The name of my hangman game is The Old Cat and Mouse Game: Hangman Style. I based my game on my love of cats (what a surprise), and I took a lot of inspiration from the classic cartoon Tom and Jerry. The premise of the game is that the cat is chasing all the little mice and desperately trying to catch them and eat them. The only way to give the cat what he wants is to get the word right, otherwise you end up with one angry kitty.
Staying with the theme of a traditional hangman game, when you guess the word right you win the game, and if you guess too many letters wrong you lose the game. However, differently from a traditional hangman game, the punishment mechanic in this game is very different. When you guess the word right, you are taken to a victory page that shows the cat sitting happily with a mouse tail in his mouth, helping the player to understand that the cat was able to catch all the mice and eat them.
However, if you guess too many letters wrong you make the poor cat very angry. Each time a wrong letter is guessed, one of the mice runs away, and the cat growls angrily. Once all the mice have ran away, you are unable to make any more moves and the game must be restarted, the cat going without his dinner. I chose this approach to the punishment mechanic because I thought it fit in well with the cat and mouse theme of my game, as cats are normally pictured as chasing mice around.
My design choices for this game mainly came from my animation. I wanted to stay with the cat theme, as I’m an avid cat lover, so I simply copied frames from my animation assignment and put them into my hangman game. I had to make several nested timelines for the cat and the mouse for the animation to work, but it all worked out in the end. The background is also from my animation, all that needed to be added was the letters, letter boxes, and the restart button. The color scheme for my game was a little bland to begin with, so I made the letter boxes and the restart button a nice purple pink to add some color. I used a typeface called Revolution, simply because I played around with a lot of different kinds of font and found that Revolution looked the best with the design of my game. The layout of my game also seemed pretty obvious, as it seemed natural to have the letter boxes at the top, the letters to guess from in the middle, and the punishment mechanic at the bottom.

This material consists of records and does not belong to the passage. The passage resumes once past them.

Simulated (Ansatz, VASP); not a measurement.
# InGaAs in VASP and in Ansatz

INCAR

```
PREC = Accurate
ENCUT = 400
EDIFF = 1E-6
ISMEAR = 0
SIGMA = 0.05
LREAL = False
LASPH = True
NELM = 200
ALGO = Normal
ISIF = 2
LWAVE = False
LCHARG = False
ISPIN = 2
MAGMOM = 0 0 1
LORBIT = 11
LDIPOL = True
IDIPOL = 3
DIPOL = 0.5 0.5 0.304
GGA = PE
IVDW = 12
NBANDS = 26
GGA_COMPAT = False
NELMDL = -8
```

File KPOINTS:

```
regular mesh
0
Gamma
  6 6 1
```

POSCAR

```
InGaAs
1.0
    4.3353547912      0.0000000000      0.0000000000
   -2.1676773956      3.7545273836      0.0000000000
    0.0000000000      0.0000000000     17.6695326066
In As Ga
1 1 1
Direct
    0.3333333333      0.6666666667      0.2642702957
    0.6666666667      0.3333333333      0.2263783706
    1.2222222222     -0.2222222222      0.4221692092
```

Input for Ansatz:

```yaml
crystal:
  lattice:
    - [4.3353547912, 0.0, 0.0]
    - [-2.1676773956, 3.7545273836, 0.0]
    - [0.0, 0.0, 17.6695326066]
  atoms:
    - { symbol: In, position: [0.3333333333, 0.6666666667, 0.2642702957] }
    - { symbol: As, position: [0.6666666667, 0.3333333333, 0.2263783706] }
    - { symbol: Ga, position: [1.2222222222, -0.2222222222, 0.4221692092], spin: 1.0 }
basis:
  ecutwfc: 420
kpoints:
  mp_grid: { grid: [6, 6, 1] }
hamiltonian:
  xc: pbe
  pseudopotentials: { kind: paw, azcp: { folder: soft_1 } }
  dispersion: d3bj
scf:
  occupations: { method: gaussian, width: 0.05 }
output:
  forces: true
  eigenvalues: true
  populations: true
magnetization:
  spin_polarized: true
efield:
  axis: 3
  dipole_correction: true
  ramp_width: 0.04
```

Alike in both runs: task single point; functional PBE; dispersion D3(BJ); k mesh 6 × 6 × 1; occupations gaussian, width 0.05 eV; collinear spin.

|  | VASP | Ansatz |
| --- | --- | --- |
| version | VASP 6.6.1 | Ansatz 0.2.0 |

I came across a few issues when I was creating my game. Making the animation work and setting up my stage with all the buttons and letters was pretty simple, it was the code that caused a lot of problems. The first issue I came across was figuring out how to make the letters appear in the letter boxes. I had all the letters hooked up as buttons, but couldn’t figure out how to create a loop that would populate the letter boxes when the right letter was clicked on. I played around with the loops for a little while, and Kim helped a lot, especially with helping me understand the logic behind the loop, and I was finally able to figure it out. The next problem I had was some of the letters not showing up in the letter boxes when guessed correctly. Some of letters would randomly not show up in the letter boxes, even when guessed correctly, and I couldn’t figure out what the problem was. I finally understood that I needed to embed the font that I was using in order to make all the letters show up. The third problem I had was making the mice disappear when a wrong letter was guessed. First I had the code make all the mice disappear at once, and then none disappeared at all. I finally figured out that I had to put all the instances of the mice into an array, and then call the array in a loop that would go through and remove one mouse at a time when a wrong letter was guessed.